Major Incident Management AI-application live!

What is Incident Management?

Incident management (IM) is the process to recover a service that does not function properly or is unavailable. A service disruption can be an employee not being able to print, but also payment transactions no longer being processed or an entire company no longer being able to log into their systems. An incident is a major incident if service recovery is critical to the performance of an organisation.

IM protects the ability to do business and avoids costs of non-productivity. Certain services, such as internet banking or iDEAL, have such importance for society that there are legal uptime requirements (and penalties for non-compliance). Issues with these services often escalate to major incidents.

Improving system availability

The new AI application improves the availability of systems by:

Ensuring uniform process execution by experts
Reducing major incident handling time
Preventing incidents from escalating to major incidents

The new application will contribute to a critical business process for the entire bank.

‘Model = Application’ using advanced AI

The structuring methodology of Knowledge Values helped to create a goal-oriented model of the (major) incident process. The advanced Match™ AI and Data Enterprise Platform facilitates the paradigmatic principle that model = application which allows the model to be immediately used by Major Incident Managers (MIMs) to guide them through the process. By consistently using the application within the IM process, uniform process execution is now guaranteed.

Servicenow integration reduces handling time

Once an incident has escalated to a major incident, the responsibility for service recovery is transferred to a MIM. To support the MIM, the application is integrated with the incident administration system ServiceNow. Information about the incident — the service, its importance to the organisation and the potentially involved IT architecture — is automatically retrieved and presented to the MIM. An employee can also enter other essential incident information. The result is an overview of the incident that the MIM can use to kick-start the service recovery.

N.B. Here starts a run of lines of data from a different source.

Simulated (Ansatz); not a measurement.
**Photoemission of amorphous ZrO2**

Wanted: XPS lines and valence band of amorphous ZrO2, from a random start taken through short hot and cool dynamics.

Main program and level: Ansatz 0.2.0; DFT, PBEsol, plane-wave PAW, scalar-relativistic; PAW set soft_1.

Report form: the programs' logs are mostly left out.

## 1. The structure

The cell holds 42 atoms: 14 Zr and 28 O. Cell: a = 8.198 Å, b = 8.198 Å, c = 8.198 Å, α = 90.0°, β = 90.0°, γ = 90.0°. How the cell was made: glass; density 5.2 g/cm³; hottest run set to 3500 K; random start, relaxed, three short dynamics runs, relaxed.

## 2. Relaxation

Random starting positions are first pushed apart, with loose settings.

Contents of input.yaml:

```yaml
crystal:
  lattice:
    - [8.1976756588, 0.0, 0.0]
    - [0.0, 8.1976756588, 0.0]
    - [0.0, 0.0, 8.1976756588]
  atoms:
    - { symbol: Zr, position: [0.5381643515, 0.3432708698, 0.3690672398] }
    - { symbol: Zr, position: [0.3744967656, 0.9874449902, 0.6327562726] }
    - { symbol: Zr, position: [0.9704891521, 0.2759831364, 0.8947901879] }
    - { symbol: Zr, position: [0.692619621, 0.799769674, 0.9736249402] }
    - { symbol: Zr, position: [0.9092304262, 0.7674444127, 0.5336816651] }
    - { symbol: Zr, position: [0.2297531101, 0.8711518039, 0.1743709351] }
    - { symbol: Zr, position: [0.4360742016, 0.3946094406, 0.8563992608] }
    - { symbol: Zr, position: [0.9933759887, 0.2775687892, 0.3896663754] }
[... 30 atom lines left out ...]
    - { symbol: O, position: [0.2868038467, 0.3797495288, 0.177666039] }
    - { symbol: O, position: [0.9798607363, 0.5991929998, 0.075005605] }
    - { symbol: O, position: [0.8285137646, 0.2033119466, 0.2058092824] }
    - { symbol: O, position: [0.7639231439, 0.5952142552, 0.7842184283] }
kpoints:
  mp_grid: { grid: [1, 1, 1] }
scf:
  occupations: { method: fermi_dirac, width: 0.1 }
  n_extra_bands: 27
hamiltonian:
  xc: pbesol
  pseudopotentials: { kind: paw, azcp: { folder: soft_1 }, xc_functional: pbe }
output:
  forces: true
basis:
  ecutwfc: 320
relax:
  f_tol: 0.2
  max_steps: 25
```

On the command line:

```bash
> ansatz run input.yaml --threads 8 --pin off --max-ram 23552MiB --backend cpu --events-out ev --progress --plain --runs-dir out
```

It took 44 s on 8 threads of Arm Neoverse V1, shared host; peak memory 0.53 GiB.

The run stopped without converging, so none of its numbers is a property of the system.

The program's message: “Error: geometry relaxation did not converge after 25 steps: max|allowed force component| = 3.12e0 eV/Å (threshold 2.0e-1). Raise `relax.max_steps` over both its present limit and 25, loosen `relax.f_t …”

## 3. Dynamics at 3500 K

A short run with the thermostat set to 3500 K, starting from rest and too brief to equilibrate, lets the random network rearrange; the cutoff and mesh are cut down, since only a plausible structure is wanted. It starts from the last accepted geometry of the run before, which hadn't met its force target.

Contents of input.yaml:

Automatic progress reporting to stakeholders

The application automatically generates reports during the major incident process (see figure). Benefits:

Siloed information becomes common knowledge. This reduces the chance of costly inappropriate actions based on misinformation or misunderstandings. Also, less time has to be spent distributing information.
Management is always up-to-date on the progress of service recovery. The MIM can focus on service recovery and spend less time informing stakeholders.
The step-wise service recovery progress is automatically saved in a retrospective document. With this document, the incident can be easily analysed afterwards. Without such a feature, reconstructing what happened is difficult, as documenting with precision is difficult during a major incident.

Preventing major incidents

The application should contribute to the goal of preventing incidents from escalating to major incidents, or even prevent incidents from occurring at all. The retrospective document helps identifying structural improvements based on lessons learned during the incident.

A possible future step is the implementation of the application in the normal incident process. The expectation is information gathering functionality will empower employees in the incident proces to solve incidents themselves. The consequence would be that less incidents escalate to major incidents. This is the ideal situation as the best way to handle a major incident is to prevent it.

What’s next?

The disruptive flexibility of The Match™ Technology Platform allows feedback of the MIMs to be quickly integrated into the model. This means that MIM knowledge can be continuously integrated in the application and directly applied during major incidents. The automatically generated documentation during the proces will prove to stakeholders that there is an unprecedented level of control that will contribute strongly to system and service availability.